When a board’s compensation committee decides on executive pay, directors can be between a rock and a hard place. Activist shareholders may vote against generous executive compensation packages they feel are not merited, yet attractive pay can be a tool to attract needed talent in an increasingly competitive and global marketplace.
As debates continue on the proper levels of compensation and its regulation, directors need to educate themselves on the best practices and current trends to create packages that are acceptable to both shareholders and executives, while advancing the goals of the company.
We see headlines daily about executive and director compensation. The recent decision of the board of Indian company Tata Consultancy Services’ to increase their CEO’s annual compensation by 67 percent, for example, recently earned a Wall Street Journal headline.
Meanwhile, statewide media are busy tracking any trends and developments they find on compensation issues, usually in a negative light. Recently, the Arizona Republic reported that CEO compensation in the state rose 48 percent in 2010. Iowa’s Des Moines Register also reports that executive pay in Iowa is on the rise. A recent article in the Atlanta Journal-Constitution details the compensation packages for the chief executives at the top 25 public companies in Georgia.
In addition to focused media attention, there are new regulations around compensation. In March of this year, the Securities and Exchange Commission proposed a rule that would require certain financial institutions to disclose the structure of their incentive-based compensation practices. The rule would also prohibit the same institutions from issuing compensation packages that encourage inappropriate risk taking.
How can directors make the best decisions about compensation packages—both for executives and directors? One of the best ways is by looking at best practices and talking to other experienced directors and expert advisors about not only the right mix of equity and cash, but also performance metrics and how to communicate with shareholders about pay packages.

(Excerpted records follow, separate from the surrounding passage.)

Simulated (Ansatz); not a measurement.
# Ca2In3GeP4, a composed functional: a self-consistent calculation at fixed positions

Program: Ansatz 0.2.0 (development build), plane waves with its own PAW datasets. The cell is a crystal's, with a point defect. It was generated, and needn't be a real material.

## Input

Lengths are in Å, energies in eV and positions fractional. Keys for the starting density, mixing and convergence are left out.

This year’s annual NACD Board Leadership Conference in Washington, DC from October 2-4, will feature a Compensation Committee Forum led by compensation experts from Pearl Meyer & Partners to provide in depth guidance for compensation committees. Attendees will discuss the latest challenges and strategies around executive compensation packages. Additionally, those in attendance will gain expert advice on communication strategies so that company talent is retained and shareholders and C-suites are satisfied.
To register for the NACD Board Leadership Conference, go to nacdonline.org/conference. Early-bird discounts are in effect until July 31. Additionally, directors and executives from NASDAQ-listed companies will save 10 percent on the registration price by entering coupon code OMXSAVE. To register or ask questions in person, please email registration@NACDonline.org or call 202-572-2088.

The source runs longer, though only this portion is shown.